Measured build times for Bengal using the benchmark suite in the repository.

---

## Test Methodology

| Parameter | Value |
|-----------|-------|
| **Machine** | Apple M2 MacBook Pro, 16 GB RAM |
| **OS** | macOS Sonoma 14.x |
| **Python** | 3.14.0 (free-threaded build) |
| **Measurement** | pytest-benchmark with statistical analysis |

### Test Content Characteristics

The benchmark suite uses **minimal test pages**:

- Simple Markdown with YAML frontmatter
- No directives (no `:::` blocks, no `{eval-rst}`)
- No syntax highlighting
- No table of contents generation
- Basic theme with navigation and footer

**Important**: Real-world sites with directives, syntax highlighting, and complex templates build slower than these benchmarks suggest. See [What Slows Builds Down](#what-slows-builds-down) for factors that affect your actual build times.

---

## Build Performance by Site Size

Cold build times (no cache) for the benchmark test content.

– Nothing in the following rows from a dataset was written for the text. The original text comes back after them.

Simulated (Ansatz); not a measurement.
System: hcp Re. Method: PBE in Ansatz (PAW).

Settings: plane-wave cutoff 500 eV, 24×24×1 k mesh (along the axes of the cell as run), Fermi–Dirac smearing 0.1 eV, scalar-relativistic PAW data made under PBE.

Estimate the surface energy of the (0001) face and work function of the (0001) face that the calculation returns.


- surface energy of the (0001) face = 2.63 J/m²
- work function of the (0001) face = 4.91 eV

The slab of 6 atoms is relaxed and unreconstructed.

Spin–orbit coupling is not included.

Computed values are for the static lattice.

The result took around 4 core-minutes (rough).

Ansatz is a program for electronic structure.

:::{warning} Workload label — render-light best case, not the committed baseline
The table below is a **render-light, minimal-content best case** (no taxonomy, no
directives, no syntax highlighting). It is **not** Bengal's committed, reproducible
baseline. The committed baseline (`benchmarks/baselines/`, `blog` archetype with
taxonomy, free-threaded 3.14t, median of 3) measures **~18–20 pages/s end-to-end** —
e.g. 1,000 pages in **56.3 s** (`PYTHON_GIL=0`). Treat the numbers below as an
upper bound for trivial sites, and see [the committed free-threading table](#free-threaded-python-impact)
and `benchmarks/baselines/SPEEDUP.md` for what reproduces.
:::

| Site Size | Build Time | Pages/Second |
|-----------|------------|--------------|
| 100 pages | ~0.4s | ~250 pps |
| 500 pages | ~1.8s | ~280 pps |
| 1,000 pages | ~3.5s | ~285 pps |
| 10,000 pages | ~35s | ~285 pps |

These numbers represent **best-case performance** with minimal content. Your results will vary based on content complexity.

---

## Incremental Build Performance

Time to rebuild when one file changes (warm cache).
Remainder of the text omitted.